Liverpool striker Luis Suárez has made it known once again this week that he is eager and willing to leave Anfield.
On Monday, Suárez’ agent, Pere Guardiola, reportedly visited Merseyside and told Brendan Rodgers and managing director Ian Ayre that Suárez wants the opportunity to participate in the Champions League, the implication being that is not something that will not occur if he remains at Liverpool.
Suárez is right; Liverpool is currently not in a position to challenge for a Champions League spot, even though the team did play better in the second half of Rodgers first season in charge. After earning just 28 points in the season’s first 20 games, including just two in the first five games, the Reds tallied 33 points out of their final 18 games.
The team only finished in seventh place, however, and against the six teams ahead of them in the table – Manchester United, Manchester City, Arsenal, Chelsea, Tottenham Hotspur and Everton – Liverpool could only manage one win in the 12 matches.
But Suárez also has it within his power to help the team improve (see his 23 goals in 33 games last season), especially if he would stop doing stupid things, such as receiving a 10-game ban for biting Branislav Ivanovic during a game against Chelsea.
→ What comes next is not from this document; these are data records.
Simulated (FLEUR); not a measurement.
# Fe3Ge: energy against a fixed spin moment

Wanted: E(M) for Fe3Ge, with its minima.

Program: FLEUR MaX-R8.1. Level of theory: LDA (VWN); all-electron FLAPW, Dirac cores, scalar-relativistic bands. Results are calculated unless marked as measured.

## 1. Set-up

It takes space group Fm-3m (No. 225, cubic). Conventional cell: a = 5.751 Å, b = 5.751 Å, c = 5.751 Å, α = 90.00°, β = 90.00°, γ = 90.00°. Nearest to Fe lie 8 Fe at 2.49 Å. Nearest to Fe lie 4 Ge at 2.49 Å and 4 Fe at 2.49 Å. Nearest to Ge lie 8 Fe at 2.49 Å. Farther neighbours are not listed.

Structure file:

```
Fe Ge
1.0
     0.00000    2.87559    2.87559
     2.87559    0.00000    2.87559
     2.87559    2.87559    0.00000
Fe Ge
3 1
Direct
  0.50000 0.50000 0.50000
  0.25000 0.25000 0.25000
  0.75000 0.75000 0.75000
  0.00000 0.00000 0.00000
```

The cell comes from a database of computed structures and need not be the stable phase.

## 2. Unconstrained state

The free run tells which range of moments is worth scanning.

Of course, it’s easier to just throw your hands up and say “not my problem” than it is to actually try and make things better at your current club. And it is just as easy for Liverpool officials to point out that they’re already not winning with Suárez, they can just as easily finish in the middle of the table without him.
The question now becomes, what is the club waiting for?
Well, for starters, they need someone willing to take on Suárez at a price that would help Rodgers and Ayre improve the club. Despite what Suárez and his agent may think, those offers are not currently pouring in, although Liverpool did turn down a £30 million offer from Arsenal last weekend.
Knowing that there is at least one other club who is interested in him seems to have helped soothe Suárez’ fragile ego for the moment.
“I have to value that, despite everything that’s happened, [English] clubs still value players for what they can do on the field,” he told The Guardian. “That makes me think that I can come back and do well over there. It’s good that the English clubs still want me.”